Tuesday, May 16, 2023

Disaster Tech's DICE Platform Tackles Disasters with Technology


 Disaster Tech is a veteran-owned organization that provides people with advanced disaster preparedness, response, and resilience tools through the use of technology. The tech company gives people the opportunity to plan, train, and prepare ahead of unforeseen disasters that might occur in the future using their Decision Sciences Integrated Collaboration Environment (DICE).


DICE is a situational awareness platform that can take in data, situation models, and texts, process them into comprehensive information, and share them across various teams involved in the crisis management. Disaster Tech designed the platform to provide its users with real-time information, which helps them make the right decisions before, during, and after the crisis.


One of the features of the DICE platform is the event monitor, which allows users of DICE to combine hazards and threat data to figure out which critical assets are at risk. The event monitor issues an automatic alert to users via text, email, and other communication platforms when an asset is being threatened, and also provides information on what form of threat the asset is facing. Additionally, DICE’s event monitor also recommends possible protective actions to users in order to minimize risk, and gives responders time to prepare for protective actions.


The Mission Manager is another feature of DICE, and it helps users of the platform coordinate and manage their various tasks in a way that improves their chances of success. This feature also allows users of the DICE platform to have a full view of how resources and tasks are being managed and coordinated before, during, and after a crisis. Also, since information is vital to managing emergency situations, the built-in notification capability of the DICE platform allows users to text and share emails with other members of their team as the situation unfolds, ensuring that every team member stays updated throughout the crisis.


Since Disaster Tech built the DICE platform, they’ve tested it in real-world situations a number of times, including in 2020, when the Red Cross reached out to Disaster Tech following the Camp Fire in Butte County, California, in 2018, the most destructive wildfire in California’s history. The Red Cross tasked Disaster Tech to prove that they had a system that could track the rebuilding process of the structures that the fire had destroyed.

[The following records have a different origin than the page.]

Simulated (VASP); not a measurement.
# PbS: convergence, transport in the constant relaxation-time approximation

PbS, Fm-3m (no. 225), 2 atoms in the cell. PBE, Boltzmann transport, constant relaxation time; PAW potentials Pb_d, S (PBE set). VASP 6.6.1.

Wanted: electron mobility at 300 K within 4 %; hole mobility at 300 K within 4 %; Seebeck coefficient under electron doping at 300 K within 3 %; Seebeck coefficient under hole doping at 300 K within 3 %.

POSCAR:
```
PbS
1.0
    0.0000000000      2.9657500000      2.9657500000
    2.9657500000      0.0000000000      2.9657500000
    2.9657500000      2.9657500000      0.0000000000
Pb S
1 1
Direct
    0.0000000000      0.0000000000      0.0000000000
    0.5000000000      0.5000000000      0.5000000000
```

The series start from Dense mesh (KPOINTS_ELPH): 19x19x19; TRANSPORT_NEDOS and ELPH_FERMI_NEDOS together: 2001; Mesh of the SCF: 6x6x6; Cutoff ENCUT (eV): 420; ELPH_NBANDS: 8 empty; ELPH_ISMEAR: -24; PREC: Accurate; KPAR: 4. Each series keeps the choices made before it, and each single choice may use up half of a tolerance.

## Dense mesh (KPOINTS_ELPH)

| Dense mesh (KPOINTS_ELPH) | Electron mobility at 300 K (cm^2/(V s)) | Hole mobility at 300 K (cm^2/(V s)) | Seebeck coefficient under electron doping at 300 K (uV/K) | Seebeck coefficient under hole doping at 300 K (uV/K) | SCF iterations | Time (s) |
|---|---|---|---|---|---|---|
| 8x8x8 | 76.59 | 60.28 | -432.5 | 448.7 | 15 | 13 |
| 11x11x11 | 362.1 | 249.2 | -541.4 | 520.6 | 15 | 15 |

Using the DICE platform, Disaster Tech gathered data which showed that many of the affected individuals hadn’t rebuilt their destroyed properties, and the wildfire had left thousands displaced. The DICE platform produced this result in a fraction of the time that other manual processes would have taken, and it also cost significantly less.


Also, Disaster Tech teamed up with utility industry partners to collect data from Hurricane Barry, which made a category one landfall in Louisiana in July 2019. Disaster Tech then utilized the data gathered from the hurricane to create a model through which the DICE platform could predict areas that were most likely to experience power outages at the parish level.


The predictive model consisted of data from three days before the hurricane began, the landfall day, and three days after the hurricane’s landfall. From the visualizations of the data on the DICE platform, Disaster Tech concluded that the model they designed predicted the areas that experienced power outages because of the hurricane with a high degree of accuracy. Disaster Tech also added live traffic data alongside available housing into its model in order to provide work crews and technicians with the best routes to access the areas experiencing the power outages.